Monday, March 24, 2008

Out of Florida: Young Woman, Older Man, and Money

I never heard of a marriage annulled after the death of a spouse, but then how often do these kind of cases come up? From the Florida Times-Union out of Jacksonville comes Sad, final days in 'sham marriage'. It is a long story, a lurid story, and here are the highlights:

BILLY SHELTON Suffering from dementia, his bank account was cleaned out, a judge says KHADIJA RHOUALMI She was 34 years younger, but captured his heart - and exploited his mind.


She was a 38-year-old student and restaurant worker who professed her undying love and eventually married him.

But the relationship between Billy Shelton and Khadija Rhoualmi was no May-December romance.

In fact, a probate judge said, it was an "extreme fraud" cooked up by Rhoualmi and her lawyer boyfriend to bilk Shelton out of his considerable assets by taking advantage of his deteriorating mental health before his 2006 death.

"It was a sham marriage," Circuit Judge Peter Dearing wrote in a decision finalized last month. "... Shelton was an incapacitated, vulnerable and elderly adult who was exploited, unduly influenced and defrauded by Rhoualmi."

The scam was so audacious the judge took the rare step of posthumously annulling the marriage.

His order undid a prenuptial agreement and will and two deeds that gave Rhoualmi title to Shelton's riverfront home and St. Johns Nursery & Tree Farm in Fruit Cove, valued at more than $3 million. He ordered her to repay $54,000 she drained from his bank accounts. The judge said she was "actively assisted" by her lover, attorney Henry Swann.
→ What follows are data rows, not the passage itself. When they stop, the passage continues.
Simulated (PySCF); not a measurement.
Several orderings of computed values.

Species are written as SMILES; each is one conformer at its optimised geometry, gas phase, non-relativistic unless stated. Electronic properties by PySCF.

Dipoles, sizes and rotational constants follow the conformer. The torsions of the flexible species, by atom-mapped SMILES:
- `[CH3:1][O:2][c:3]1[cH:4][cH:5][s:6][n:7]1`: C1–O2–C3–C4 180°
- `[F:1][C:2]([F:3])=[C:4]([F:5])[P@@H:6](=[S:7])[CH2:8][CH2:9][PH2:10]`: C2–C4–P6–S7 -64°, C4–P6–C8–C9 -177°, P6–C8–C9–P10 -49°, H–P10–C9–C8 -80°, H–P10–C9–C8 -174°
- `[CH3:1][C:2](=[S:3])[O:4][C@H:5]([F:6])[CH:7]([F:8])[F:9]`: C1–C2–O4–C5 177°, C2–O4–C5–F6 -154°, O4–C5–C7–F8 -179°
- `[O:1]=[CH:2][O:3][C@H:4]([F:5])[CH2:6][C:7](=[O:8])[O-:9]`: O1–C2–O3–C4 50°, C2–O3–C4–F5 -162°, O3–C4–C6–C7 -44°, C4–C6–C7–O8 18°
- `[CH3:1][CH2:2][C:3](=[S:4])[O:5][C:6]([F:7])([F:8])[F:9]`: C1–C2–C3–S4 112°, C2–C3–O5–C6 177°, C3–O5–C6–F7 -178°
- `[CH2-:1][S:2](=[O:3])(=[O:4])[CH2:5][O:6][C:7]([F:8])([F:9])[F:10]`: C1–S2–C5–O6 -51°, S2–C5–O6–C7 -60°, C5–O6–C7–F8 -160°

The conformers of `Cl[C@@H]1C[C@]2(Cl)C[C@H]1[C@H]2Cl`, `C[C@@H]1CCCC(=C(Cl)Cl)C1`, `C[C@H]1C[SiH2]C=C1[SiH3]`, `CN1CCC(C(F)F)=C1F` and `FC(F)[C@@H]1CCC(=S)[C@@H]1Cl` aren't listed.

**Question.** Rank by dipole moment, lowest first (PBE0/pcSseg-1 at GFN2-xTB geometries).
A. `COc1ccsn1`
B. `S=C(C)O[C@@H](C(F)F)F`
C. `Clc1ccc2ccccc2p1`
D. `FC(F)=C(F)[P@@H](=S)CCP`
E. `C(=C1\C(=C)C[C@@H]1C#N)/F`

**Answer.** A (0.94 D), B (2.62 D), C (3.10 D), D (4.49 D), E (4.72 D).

Before anyone gets into lawyer bashing mode consider this paragraph:

A month later, two doctors hired by Shelton's lawyers found him suffering from a form of dementia and mentally incompetent to make financial and legal decisions. Dearing determined in June 2006 that he was incapacitated and appointed his son as guardian.

And I certainly agree with these sentiments:

He and attorney Meux said the case offers valuable lessons about the vulnerability of some elderly people.

"It's always possible that somebody can be out there to take advantage of them," Meux said. "It should be a wake-up call to family members to make sure that someone's watching over your relatives."